After the decade old video of Donald Trump making lewd comments was released, the Wall Street Journal and NBC News ran a poll of likely voters that showed Clinton leading Trump by 11 points.

The survey shows that “38% believed that the comments had disqualified Mr. Trump for office and he should withdraw, with 42% disagreeing with the idea that he should exit the race,” which is nothing more than the base supporters backing their candidates.

This poll was taken before the debate Sunday night and likely shows nothing more than a highly politicized over-exaggeration of Trump’s statements.

After Trump’s great performance in last night’s debate where he reminded the American people of Bill Clinton’s scandals as well as Hillary Clinton getting a rapist off the hook, this 11 point lead this will likely change as people acknowledge that Trump’s statements were in fact just “locker room banter.”

The results of the Wall Street Journal/NBC News survey can be seen below:

According to the new survey, Mrs. Clinton jumped to an 11-point lead over Mr. Trump, 46% to 35%, among likely voters on a ballot including third-party candidates, up from 6 percentage points in September, when the split was 43% to 37% in a four-way contest.

The Wall Street Journal/NBC News survey was taken Saturday and Sunday, in the time between the video being released and his defense of his comments in Sunday’s televised debate with Hillary Clinton. In that debate, Mr. Trump said he had been engaging in “locker room talk’’ and revived accusations of sexual assault by Mrs. Clinton’s husband, former President Bill Clinton.

Interviews for the poll were continuing Monday and could signal whether Mr. Trump had rebounded after Sunday’s debate.

The newly public recording, in which Mr. Trump bragged that his celebrity allowed him to grope and kiss women, prompted wide condemnation within his own party—and calls from some elected GOP officials for him to step aside in favor of another nominee.

However, the survey of 500 registered voters found that 38% believed that the comments had disqualified Mr. Trump for office and he should withdraw, with 42% disagreeing with the idea that he should exit the race.


On the other hand, 42% of voters agreed with the statement that the tape should not be an issue in the race because it is a decade old and because Mr. Trump has apologized. Some 52% disagreed.

About one-third of voters said they saw Mr. Trump’s comments on the tape as inappropriate, but typical of how some men talk in private, in keeping with Mr. Trump’s description of his remarks.

By contrast, a larger share, 41%, said agreed with the statement that Mr. Trump’s comments were “completely unacceptable” and had crossed a boundary into describing “touching women in a sexual way without their consent.’’

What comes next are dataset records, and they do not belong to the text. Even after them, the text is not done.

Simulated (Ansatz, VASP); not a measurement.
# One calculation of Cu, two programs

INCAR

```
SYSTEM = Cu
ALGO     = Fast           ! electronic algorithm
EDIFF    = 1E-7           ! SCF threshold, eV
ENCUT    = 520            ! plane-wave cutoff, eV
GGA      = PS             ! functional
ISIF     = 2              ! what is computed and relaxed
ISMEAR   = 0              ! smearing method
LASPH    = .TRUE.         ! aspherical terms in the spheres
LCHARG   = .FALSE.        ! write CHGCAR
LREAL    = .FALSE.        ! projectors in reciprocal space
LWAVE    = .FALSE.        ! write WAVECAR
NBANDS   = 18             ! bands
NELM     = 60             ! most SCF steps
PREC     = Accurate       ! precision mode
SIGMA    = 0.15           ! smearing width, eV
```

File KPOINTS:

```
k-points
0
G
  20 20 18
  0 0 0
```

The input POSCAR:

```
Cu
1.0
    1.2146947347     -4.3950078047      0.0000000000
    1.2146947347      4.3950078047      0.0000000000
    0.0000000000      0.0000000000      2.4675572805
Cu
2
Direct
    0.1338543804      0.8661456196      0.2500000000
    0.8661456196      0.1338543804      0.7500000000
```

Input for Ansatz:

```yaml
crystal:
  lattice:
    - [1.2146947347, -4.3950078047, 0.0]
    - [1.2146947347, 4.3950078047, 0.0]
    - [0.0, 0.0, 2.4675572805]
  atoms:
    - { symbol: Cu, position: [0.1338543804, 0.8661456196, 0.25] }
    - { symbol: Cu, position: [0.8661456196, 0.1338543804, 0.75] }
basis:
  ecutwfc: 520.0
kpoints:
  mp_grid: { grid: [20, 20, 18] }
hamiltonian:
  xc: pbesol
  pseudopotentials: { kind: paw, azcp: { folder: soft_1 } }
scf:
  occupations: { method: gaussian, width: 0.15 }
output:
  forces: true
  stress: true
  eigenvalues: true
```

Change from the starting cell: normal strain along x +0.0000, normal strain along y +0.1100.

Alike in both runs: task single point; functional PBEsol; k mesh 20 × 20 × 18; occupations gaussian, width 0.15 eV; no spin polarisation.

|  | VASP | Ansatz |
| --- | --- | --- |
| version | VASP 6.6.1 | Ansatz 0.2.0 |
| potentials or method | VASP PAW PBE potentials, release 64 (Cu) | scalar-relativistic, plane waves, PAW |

The poll tested the candidates in a four-way contest that also included Libertarian Party nominee Gary Johnson and Green Party candidate Jill Stein. Their standing remained unchanged from September, drawing support from 9% and 3% of likely voters.

The poll found Mrs. Clinton running stronger with her party base than Mr. Trump is with his. Some 72% of Republicans said they would vote for Mr. Trump, well below the 85% of Democrats backing Mrs. Clinton. That stands as a troubling sign for the GOP nominee. There are usually fewer Republicans than Democrats in the presidential voter pool, and GOP nominees cannot afford to lose many members of their own party.

The weekend survey found signs of women moving away from Mr. Trump. Mrs. Clinton’s advantage among women increased to 21 percentage points, from 12 points in the September Journal/NBC Survey. Mr. Trump retained a small, single-point advantage among men.

Mr. Trump has recovered from a string of controversies in the past, but the 2005 recording was the first to trigger mass defections by fellow Republicans. At the same time, some voters may view his debate performance Sunday as credible, helping him to slow the erosion.

The poll found that 67% of Republicans say that GOP candidates should continue to support him as the nominee. That illustrates the political risks facing other Republican officeholders who are thinking of disavowing Mr. Trump, because they may face backlash from a sizable number of GOP voters.

But in a sign that Republicans could suffer big down-ballot losses as a result of the new controversy, the poll found the advantage of the Democrats on the question of which party should control Congress widened to 7 percentage points, up from 3 percentage points in a Journal/NBC News survey last month.

The Journal/NBC News survey was conducted Oct. 8-9 and included 500 registered voters. The margin of error for that sample was plus or minus 4.38 percentage points.